Diamond and Horovitz are relatively buttoned down in their presentations, but that’s to be expected of two men who are now in their mid-50s. It’s also a great juxtaposition to their admittedly immature younger selves, and the film is full of them calling out themselves and Yauch for being doofuses or disrespectful during their early years.
One’s reaction to the film will likely lie in how invested he or she is in the band itself. For hardcore fans, there likely aren’t any huge revelations. For those, like me, who have always enjoyed the band’s music but never became superfans, there are multiple tidbits that are, if not shocking, hugely interesting.
That includes how the band grew to despise their most famous album, License to Ill, with joke songs like “(You Gotta) Fight for Your Right (To Party)” and “Girls” taking on a life of their own when the band became successful. Or how Yauch was the driving force of the band, leading them in directions that both defined their uniqueness and maintained their popularity through the years.
Given that Diamond, Horovitz, and Jonze are the ones putting on the show that was turned into the movie, there is no “other side of the story.” So when they detail how Russell Simmons and Rick Rubin, the founders of the Def Jam record label, cheated them out of royalties for License to Ill, it is told without any perspective from Simmons or Rubin. That information would be valuable to know, but wouldn’t necessarily fit in a film like this.

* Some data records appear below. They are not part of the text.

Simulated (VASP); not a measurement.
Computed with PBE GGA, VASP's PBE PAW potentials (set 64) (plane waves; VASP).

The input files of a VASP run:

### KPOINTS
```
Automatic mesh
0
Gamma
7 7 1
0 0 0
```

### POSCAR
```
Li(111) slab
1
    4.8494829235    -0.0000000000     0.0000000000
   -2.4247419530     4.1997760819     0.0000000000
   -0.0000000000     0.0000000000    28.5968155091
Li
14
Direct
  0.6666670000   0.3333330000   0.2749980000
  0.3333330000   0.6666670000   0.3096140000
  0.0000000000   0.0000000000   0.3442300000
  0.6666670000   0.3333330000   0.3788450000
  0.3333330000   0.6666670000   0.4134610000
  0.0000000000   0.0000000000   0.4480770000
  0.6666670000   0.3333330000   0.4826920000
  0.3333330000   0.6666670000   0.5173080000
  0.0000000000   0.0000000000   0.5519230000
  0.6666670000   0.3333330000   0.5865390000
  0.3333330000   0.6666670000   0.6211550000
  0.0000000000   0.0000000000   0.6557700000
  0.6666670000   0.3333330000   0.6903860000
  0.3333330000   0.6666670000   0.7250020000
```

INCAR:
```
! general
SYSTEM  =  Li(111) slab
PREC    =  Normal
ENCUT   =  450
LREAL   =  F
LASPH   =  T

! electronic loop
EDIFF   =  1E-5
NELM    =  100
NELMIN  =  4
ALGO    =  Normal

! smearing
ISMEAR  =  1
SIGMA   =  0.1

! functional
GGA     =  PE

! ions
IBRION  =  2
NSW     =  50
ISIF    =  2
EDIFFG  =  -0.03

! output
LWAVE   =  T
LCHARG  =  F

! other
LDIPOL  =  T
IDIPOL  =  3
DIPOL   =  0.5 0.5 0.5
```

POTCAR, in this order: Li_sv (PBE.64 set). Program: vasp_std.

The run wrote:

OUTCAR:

In the end, it’s the reliving of the songs and how they were created that carry the day. “Fight for Your Right,” “No Sleep till Brooklyn,” “So What’cha Want,” “Sabotage,” “Intergalactic,” and more remain as invigorating as when they were first released, even if we only get to hear snippets of most of the songs.
Fans like the ones who packed the Kings Theatre will love Beastie Boys Story the most, but the personalities of Diamond and Horovitz and stories they tell are enough to draw in even non-fans. It might have unimaginable 34 years ago, but the Beastie Boys are elder music statesmen worthy of veneration in a great documentary like this.
Beastie Boys Story premieres on Apple TV+ on April 24.